Economists Warn of Increased Debt in African Countries

  • Botswana among countries expected to record a budgetary deficit of about P8 billion in 2017
  • Budgets of Sub-Sahara African countries shifted from a surplus of 0.6% between 2006 and 2008 to a deficit of 2.2% in 2016


Economists have cautioned that government debt in Africa could increase as countries in the continent are inclined to borrowing money from global financing market to narrow their fiscal deficits.
In the World Bank’s October 2017 Africa Pulse report which analyzed trends in African economies, the bank’s economists stated that the budgets of Sub-Saharan African countries shifted from a surplus of 0.6% between 2006 and 2008 to a deficit of 2.2% in 2016. Figures from the report show that following the deficit, borrowing in the region increased and debt issuance increased from an average of US$3.5 billion in 2010–13 to US$6.2 billion in 2014-17.
World Bank economists state that as the global economy continued to strengthen in 2017 and financing conditions remain favorable, Sub Saharan Africa countries with budgetary deficits are highly likely to borrow more money to supplement their budgets, a development which could result with rising debt in the region. “Global financing conditions are generally supportive. International bond and equity flows in the region are increasing, and are helping to finance the current account deficits and cushion foreign reserves,” said the economists.

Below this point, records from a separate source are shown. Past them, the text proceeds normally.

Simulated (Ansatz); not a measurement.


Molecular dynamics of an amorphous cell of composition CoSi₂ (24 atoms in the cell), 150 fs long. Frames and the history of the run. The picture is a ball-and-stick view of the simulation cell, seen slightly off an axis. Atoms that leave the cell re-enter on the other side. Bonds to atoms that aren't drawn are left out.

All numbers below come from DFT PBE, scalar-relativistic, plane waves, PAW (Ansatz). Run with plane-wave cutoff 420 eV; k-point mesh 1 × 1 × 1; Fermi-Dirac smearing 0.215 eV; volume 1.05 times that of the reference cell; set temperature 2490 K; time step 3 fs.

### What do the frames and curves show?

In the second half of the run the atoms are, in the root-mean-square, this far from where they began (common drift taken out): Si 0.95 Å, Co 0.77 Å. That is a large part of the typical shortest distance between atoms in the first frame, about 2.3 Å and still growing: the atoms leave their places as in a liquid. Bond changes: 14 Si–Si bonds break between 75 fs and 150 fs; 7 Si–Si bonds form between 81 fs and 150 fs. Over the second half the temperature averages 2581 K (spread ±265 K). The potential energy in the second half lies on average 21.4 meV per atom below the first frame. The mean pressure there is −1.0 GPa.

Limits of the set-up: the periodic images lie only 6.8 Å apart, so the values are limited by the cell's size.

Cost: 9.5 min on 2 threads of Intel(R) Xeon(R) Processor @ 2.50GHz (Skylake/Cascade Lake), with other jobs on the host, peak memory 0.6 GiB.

Botswana is among Sub Saharan Africa countries which are expected to, this year, record a budgetary deficit amounting to around P8 billion and opposition political parties warned that if government decides to borrow to supplement development budget it could find itself with increased debt and inefficient projects, due to low accountability in spending in mega projects. Due to budgetary deficit, Botswana is among Sub Saharan African countries which started borrowing, she recently borrowed a loan amounting to P1.5 billion from the global financial market to finance expansion of water infrastructural projects, a decision which is expected to increase government debt.
The World Bank has revealed that the largest increase in debt burdens since 2013 has been observed in oil exporters, with Angola, Chad, the Republic of Congo, and Gabon all seeing a higher increase in debt. The bank added that in Angola and Gabon’s debt is over 60 percent of GDP, in the Republic of Congo debt has risen above 100 percent. “Government debt in 2017 is projected to rise but remain low in Nigeria and stabilizes in Chad but the two countries are expected to continue to face high debt servicing costs.”
The World Bank stated that among metal exporters, government debt continued to rise in Niger and is to exceed 50 percent of GDP in 2017. The bank noted that Mozambique defaulted on its debt in January 2017 and added that although the country’s public debt-to-GDP ratio appears to have declined, the debt burden remains unsustainable. “In South Africa, government debt in 2017 is expected to rise 2 percentage points to about 53 percent of GDP.”
The bank’s report points that among non-resource intensive countries, government debt in Ethiopia and Senegal is rising as these countries continue to borrow to finance ambitious infrastructure investment programs. In 2017, several countries, including Senegal, have tapped the international bond market to cover their financing needs. “With many other countries planning to return to the market, the higher cost of financing fiscal deficits on international credit markets at a time when U.S. policy interest rates are normalizing could increase sovereign risk across the region.”
The World Bank’s Africa Pulse report indicates that rising capital accumulation by the countries has not necessarily come along with greater efficiency of investment in spending and the decline in the efficiency of investment can be attributed, among other things, to; resource misallocation, poor human and physical capital complementarities, inefficiencies in the application of existing technologies, insufficient skills and other capabilities for the adoption of new technologies, and distortive public policies.